Thursday, May 1, 2014

Doesn't the Holocaust prove that God does not exist?

We can apply this argument to anything violent that happens whether it is the Holocaust or someone going postal in a school, mall or workplace. The problem with the logic is that God didn’t pull the trigger. A person did. In the case of the Holocaust, it was a group of people. Hitler & his advisors decided to implement the final solution & ordered soldiers to pull the trigger or push the lever to generate poisonous gas. The soldiers also made the decision to comply with the order making them share the guilt of these crimes as well.  God gives us the ability to make our own decisions, but that doesn’t mean we always do the right thing. Some of our decisions are bad ones or may even be outright evil.

Why wouldn’t God just make us so that we couldn’t ever commit those kinds of horrible crimes? If God did that, he would have to take away our free will, our ability to make good or bad decisions. What if God wanted to create people who would love him of their own free will? If God took away our free will, then the only people that would love God are the people he forced to love him. Without free will, they could never change their minds & not love God. Would that truly be love? Or just another form of slavery?
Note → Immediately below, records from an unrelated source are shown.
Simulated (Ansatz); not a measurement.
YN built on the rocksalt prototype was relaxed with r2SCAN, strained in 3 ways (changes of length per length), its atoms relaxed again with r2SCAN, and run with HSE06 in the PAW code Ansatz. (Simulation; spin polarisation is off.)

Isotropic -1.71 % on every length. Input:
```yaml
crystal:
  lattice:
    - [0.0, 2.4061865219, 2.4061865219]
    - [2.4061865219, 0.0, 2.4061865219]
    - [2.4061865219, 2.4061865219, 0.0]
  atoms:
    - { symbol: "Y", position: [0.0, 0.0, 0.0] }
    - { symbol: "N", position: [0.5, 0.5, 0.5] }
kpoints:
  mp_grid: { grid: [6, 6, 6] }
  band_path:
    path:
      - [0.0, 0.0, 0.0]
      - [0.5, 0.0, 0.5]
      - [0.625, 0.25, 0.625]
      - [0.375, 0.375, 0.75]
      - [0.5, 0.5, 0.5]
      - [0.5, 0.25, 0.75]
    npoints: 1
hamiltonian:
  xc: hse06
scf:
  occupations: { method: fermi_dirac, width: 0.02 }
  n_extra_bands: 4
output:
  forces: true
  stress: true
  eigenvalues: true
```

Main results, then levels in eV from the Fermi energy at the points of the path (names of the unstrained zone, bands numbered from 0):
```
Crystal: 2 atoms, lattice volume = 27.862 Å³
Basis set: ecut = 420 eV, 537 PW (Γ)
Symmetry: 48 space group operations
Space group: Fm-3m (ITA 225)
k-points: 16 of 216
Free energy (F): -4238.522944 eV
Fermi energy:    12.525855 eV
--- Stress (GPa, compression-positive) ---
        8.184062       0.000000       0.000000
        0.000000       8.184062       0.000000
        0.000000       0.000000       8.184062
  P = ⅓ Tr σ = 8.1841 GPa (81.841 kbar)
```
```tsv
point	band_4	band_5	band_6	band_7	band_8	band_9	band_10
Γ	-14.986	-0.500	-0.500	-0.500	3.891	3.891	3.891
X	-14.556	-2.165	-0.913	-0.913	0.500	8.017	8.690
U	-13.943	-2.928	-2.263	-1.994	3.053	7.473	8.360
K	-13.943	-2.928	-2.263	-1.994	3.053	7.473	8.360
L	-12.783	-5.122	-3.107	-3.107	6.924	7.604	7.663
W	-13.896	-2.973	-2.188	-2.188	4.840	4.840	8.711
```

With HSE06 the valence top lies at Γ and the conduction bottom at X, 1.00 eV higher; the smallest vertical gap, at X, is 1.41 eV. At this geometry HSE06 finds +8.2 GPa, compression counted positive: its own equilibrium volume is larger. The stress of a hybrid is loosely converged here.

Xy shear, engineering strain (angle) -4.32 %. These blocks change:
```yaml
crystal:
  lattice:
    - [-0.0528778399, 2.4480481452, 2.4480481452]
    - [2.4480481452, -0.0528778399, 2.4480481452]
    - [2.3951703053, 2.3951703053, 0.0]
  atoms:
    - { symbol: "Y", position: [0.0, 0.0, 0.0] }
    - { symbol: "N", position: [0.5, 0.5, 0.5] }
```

Let’s apply similar logic to a marriage between 2 people. There are good times & bad times, times when they are richer & healthier & times when they are in poor health or just plain poorer. If the marriage survives 50-60 years, that seems like a very successful marriage, because the love lasted through thick & thin. Most of us would guess that these 2 people deeply loved one another.

We might come to different conclusions if we found out that all marriages were arranged & divorce was illegal in that country.  Was the marriage highly successful? It’s a lot less likely.  Can we still say that both people loved one another deeply, since they stayed together? No. Can we say they at least loved one another in the beginning, because they married? Again no. It wasn’t their decision. Likewise if we were forced to love God, it would not be genuine love. Only if we have the option of not loving God can we eventually decide on our own to earnestly love him.

God does not create sin or evil. He loves us & wants us to love him back, so he gave us the free will to make our own decisions. Unfortunately, we can decide to sin & commit evil.  Instead of proving God doesn’t exist, the Holocaust is proof that humans can make some exceptionally evil decisions.

On my weakdays when I am filled with doubt, belief in God seems like such a tiny hope. That tiny spark of hope, though, allows me to think that someday all the victims of the Holocaust will see God’s justice prevail. If you conclude that the Holocaust proves God doesn’t exist, then you have no hope at all, the wrongs will never be righted & the legacy of the Holocaust is at best despair & anger at such a great injustice.  A tiny hope is definitely better than no hope at all.